New Review: My Amazing Boyfriend (2016)

My Amazing Boyfriend, wide for blogWho would have thought that the first entry for 2016 in my best rom-com list would be a Chinese drama – albeit one with a Korean lead. Yes, I’m talking about My Amazing Boyfriend. It’s a fun rom-com action fantasy about an actress who gets mixed up with a handsome 400-year-old man with superpowers.

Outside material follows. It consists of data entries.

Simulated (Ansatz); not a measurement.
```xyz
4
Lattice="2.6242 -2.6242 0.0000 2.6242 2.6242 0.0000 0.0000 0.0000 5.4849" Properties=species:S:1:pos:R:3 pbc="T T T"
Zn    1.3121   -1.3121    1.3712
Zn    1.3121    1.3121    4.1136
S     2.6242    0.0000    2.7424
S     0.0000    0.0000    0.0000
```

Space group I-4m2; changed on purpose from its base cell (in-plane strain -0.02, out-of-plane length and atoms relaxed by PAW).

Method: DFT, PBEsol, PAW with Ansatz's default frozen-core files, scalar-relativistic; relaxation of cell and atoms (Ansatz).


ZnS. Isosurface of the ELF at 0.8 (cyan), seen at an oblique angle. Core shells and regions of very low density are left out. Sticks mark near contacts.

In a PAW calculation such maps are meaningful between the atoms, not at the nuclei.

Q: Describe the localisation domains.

Here’s the detailed review (for a condensed version and more K-rom-com recommendations, go here):

My Amazing Boyfriend
A hilarious rom-com action fantasy about an unlucky actress, Tian Jing Zhi (played by Wu Qian), who awakens a mysterious 400-year old man with superpowers. Bound by blood ties to her, he moves in with the initially unwilling, rather volatile and very expressive Jing Zhi, looking for his mortal enemy.
Wait a moment … an actress and a mysterious being with superpowers? Doesn’t this sound familiar? Yes, this is the Chinese drama “inspired” by My Love from the Star and the looks of the male lead, Korean model Kim Tae Hwan, won’t let you easily forget it. But no worries: Even though there are some similarities, this is clearly not a remake. In fact, it is fun to see how the writer comes up with a different story, given the similar premise. The drama is also different in tone – more crazy over-the-top comedy chunks (balanced by some serious action/thriller aspects) and less heart-wrenching melo parts. It’s sort of like an indie version of the MLFTS blockbuster with its big stars and its big budget. Okay, enough of these comparisons. What I really want to say is this: This drama can completely hold its own and the sooner you abandon any comparisons to MLFTS, the more fun you have watching it.
Other details: There are 28 episodes but each episode is only 45 minutes long. So in the end, it’s more like a 21 episode K-drama timewise. The episodes’ intro section (about one and a half minutes long) gives away too much, so I highly recommend skipping it. Sometimes the show feels a little heavy-handed (e.g. there’s an episode consisting almost only of flashbacks) and the ending could be improved. These are minor issues. Two drawbacks, though: The intentional over-acting comes with a price – we are more amused but we are also less emotionally engaged. Plus, there is a change of tone and focus two-thirds of the way in from a mix of rom-com and thriller with a touch of melo vibe to mostly thriller. Some people might like that. Me – not so much. Very good (first 2/3), good (last 1/3).